An ounce of prevention? It’s worth a great deal more than a pound of cure when it comes to your corporate information systems.

Old adages stick around for a reason; they are usually filled with profound common sense. I feel compelled to share some experiences from the past few weeks that this particular gem fits like a glove. But first, let’s set the context.

We are DaaSle. We are in the IT business to bring value to our clients. We are an elite group of experienced technical ninjas, adept at the art of engineering new and innovative ways to meet IT challenges. Our solutions are comprised of technologies from leading vendors and our overall process is designed to increase revenue, avoid and/or reduce cost, leverage our clients existing IT investments, minimize risk and ensure alignment of IT to achieve business goals.

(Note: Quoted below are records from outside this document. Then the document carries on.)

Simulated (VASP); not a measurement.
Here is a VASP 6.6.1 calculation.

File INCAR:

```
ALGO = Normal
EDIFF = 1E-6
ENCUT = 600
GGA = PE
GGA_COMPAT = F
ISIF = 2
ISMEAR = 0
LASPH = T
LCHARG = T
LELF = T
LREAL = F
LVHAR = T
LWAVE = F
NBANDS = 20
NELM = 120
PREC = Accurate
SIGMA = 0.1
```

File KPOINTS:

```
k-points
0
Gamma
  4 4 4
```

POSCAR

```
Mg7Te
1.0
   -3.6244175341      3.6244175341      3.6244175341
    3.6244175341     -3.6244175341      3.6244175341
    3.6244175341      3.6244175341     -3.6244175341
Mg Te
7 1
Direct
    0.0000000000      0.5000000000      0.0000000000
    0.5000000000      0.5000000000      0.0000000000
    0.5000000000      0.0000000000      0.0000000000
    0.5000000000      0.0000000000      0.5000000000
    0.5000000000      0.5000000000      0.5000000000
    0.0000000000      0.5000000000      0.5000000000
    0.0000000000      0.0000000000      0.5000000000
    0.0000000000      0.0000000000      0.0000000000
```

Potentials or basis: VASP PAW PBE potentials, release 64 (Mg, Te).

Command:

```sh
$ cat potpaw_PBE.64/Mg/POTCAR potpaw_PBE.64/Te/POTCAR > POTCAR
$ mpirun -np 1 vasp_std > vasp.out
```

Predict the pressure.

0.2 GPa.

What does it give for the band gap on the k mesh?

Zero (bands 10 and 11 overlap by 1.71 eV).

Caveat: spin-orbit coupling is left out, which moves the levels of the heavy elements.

One of our marquee services is the design and implementation of on-premises, cloud-based and hybrid data protection systems (backups, for short) and as a result, we have some experience in helping our customers recover their data when disaster strikes.

Now, on with the story… In the last month we have spent a lot of human brain cycles getting 3 “new” customers back into operation. The reason I say human brain cycles is that I don’t think AI is going to be able to solve this problem any time soon – AI has no “gut feeling”, no intuition. It can be a big help when it comes to scouring petabytes of data in search of valuable patterns, but it will be a while till an AI can match the creative energy and overall synergy a team of experienced humans engaged in a collaborative effort and working toward a common goal. So, a quick tip of the hat to the leadership of the CIO’s involved, the helpfulness of the vendors involved and the tenacity and hard work of the client IT staff and DaaSle ninja’s. Your efforts literally saved three companies, kudos to you all! 

The following three cases have one thing in common: they were all avoidable situations.

Company A:

I got a call at 7am on Thursday morning, when the tired CIO informed me he needed immediate IT support, since his financial application was “down”. He indicated he and his IT person had been up all night, since, without a place to enter orders and create invoices, their business was effectively shut-down. He had been on manufacturer tech support, escalated tickets and all the basic checklists had been exhausted. We arranged a quick web conference call, and soon had our ninja’s trouble-shooting along-side this customer for most of the day and half of the next. This could have easily been an RPE (resume producing event) for the CIO, so we worked as part of his team until we were able to restore the financial system. While he didn’t lose his job, this CIO lost 2 full days of production, 2 nights of sleep and his credibility with management and the user base. We are currently in the process of designing and implementing a remote fail over configuration for his critical applications, off-site replication of his entire VMware infrastructure, a well-designed backup system and a DR Plan.

Company B:

Similar call at 9pm on a Monday night, this client had experienced a system crash that had resulted in corrupt and missing data as well as their primary file server (the life-blood of their business) being unable to boot. Users were complaining about slow and/or no response from several other critical business systems and in the process of attempting to recover they found that both local and off-site backups were corrupted and mostly unusable. As the client was in close proximity we were able to have 2 ninjas on site by 8am the next day. It was unclear at the initial triage meeting what had happened, when it happened and what the extent of the damage was. We did not know what we did not know.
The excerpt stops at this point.